The Challenge

3789 followers

How can we strengthen the Internet for free expression and innovation? read the brief

Entry

Global Internet Monitoring Project

The internet's potential as a medium for innovation and self-expression is hampered by increasingly invasive surveillance and censorship practices, which stifle the freedom of expression and the empowerment of marginalized voices worldwide. The incidental, anecdotal reporting on these practices is insufficient to provide policy makers, researchers and the general public with a comprehensive perspective on the scope and reach of these practices. Our goal is to provide a monitoring platform that delivers structured, up-to-date information that reflects the reality of internet censorship and surveillance, using open software, an ethical data governance framework, and peer reviewed methodologies.
1. Who are the users or target customers of your project, and what have you learned from them so far?

Our audience is very broad, but can be split into three categories: 1) researchers and data analysts, 2) programmers and developers, and 3) journalists, policy makers and the general public. The boundaries that delineate these categories roughly correspond to the level of granularity of the datasets to be consumed. 

Researchers, analysts: raw data.

The raw, unfiltered data is most likely to be useful for individuals and groups working in research. They could have very specific criteria requirements such as the need to analyze a precise network event, coming from a set of countries within given time intervals. Conversely, the raw data should also allow for original experiments pertinent to a respective researcher's field. For example, social scientists might attempt correlating data from the Global Internet Monitoring Project with sentiment analysis results from prior research.  Chokepoint Project and the Tor Project will be releasing the raw data generated as it becomes available in a bulk format. We will use this input to feed Application Programming Interfaces (APIs) described below.

Programmers, developers: structured data, APIs.

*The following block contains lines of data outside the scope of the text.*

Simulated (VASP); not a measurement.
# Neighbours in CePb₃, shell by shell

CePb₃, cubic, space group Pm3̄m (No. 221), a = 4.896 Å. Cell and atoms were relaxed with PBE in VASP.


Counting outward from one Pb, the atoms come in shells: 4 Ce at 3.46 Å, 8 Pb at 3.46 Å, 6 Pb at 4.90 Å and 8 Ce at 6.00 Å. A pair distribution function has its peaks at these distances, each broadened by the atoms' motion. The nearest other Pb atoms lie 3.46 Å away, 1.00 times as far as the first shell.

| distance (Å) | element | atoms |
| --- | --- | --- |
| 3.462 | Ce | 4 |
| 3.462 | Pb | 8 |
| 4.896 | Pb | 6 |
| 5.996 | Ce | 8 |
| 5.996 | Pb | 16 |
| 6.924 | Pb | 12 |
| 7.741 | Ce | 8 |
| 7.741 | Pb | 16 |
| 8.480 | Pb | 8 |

Programmers, developers and other groups building tools requiring structured data make up the second targeted users group. APIs are abstraction layers meant to remove most of the processing required to generate meaningful data for a given use case. This data will be predictable in its format, periodically updated, clearly organized and documented according to specifications made public. Typical use cases for this level of data granularity would be a resource endpoint providing data about blocked website domains in a country or a list of backends that appear to manipulate headers sent from our probes. Chokepoint and Tor will be leveraging the raw data gathered to create simple APIs for potential data consumers.

General public, journalists, policy makers : data applications. 

By creating compelling visualizations, condensed reports and rich diagrams from API data, one can communicate a strong message. These tools are popular among journalists looking for effective ways to contextualize facts. Policy makers can make more informed decisions if they are presented with solid data in accessible form. The general public should also have access to these tools and be able to contribute by creating their own easily. Chokepoint and Tor will lead by example by creating sample application that demonstrate the use of our produced structured data.
An important lesson we have learned from our target groups is the importance of involvement at each stage of the data publication process, providing useful tools along the way. It it also quite common to observe scientists, journalists or researchers produce papers and articles without releasing the raw data alongside it. In this respect, we hope to set an example by exposing our methodology and raw data to public scrutiny in the hopes of providing what could be considered a "best practice" in the field of internet monitoring data analysis.
 
2. What assumptions are you making in what you propose, and how will you test them?
The core approach of this project is NOT to assume, but to test. That having been said there are the fundamental assumptions that:

A)        The events to be tested for with the probes do in fact take place in certain countries. (based on previous reports, projects, etc.)

B)        The events to be tested will change over time.

C)        These events are detrimental to free speech, net neutrality, equal access to information and the like. 

D)        Gathering this test data in an ongoing fashion will provide hard fact as to the technical state of affairs. 

E)        Public dissemination of this data both in its raw format and in digested form will raise awareness and positively impact a large number of people.

F)        Understanding both means and content of interference will improve successful mitigation of this interference. 

Responding to this question more technically the following can be said: 

A)        Different network tests have different assumptions. For this reason all of the test results always need to be cross referenced with results from a network vantage point that does not perform network filtering.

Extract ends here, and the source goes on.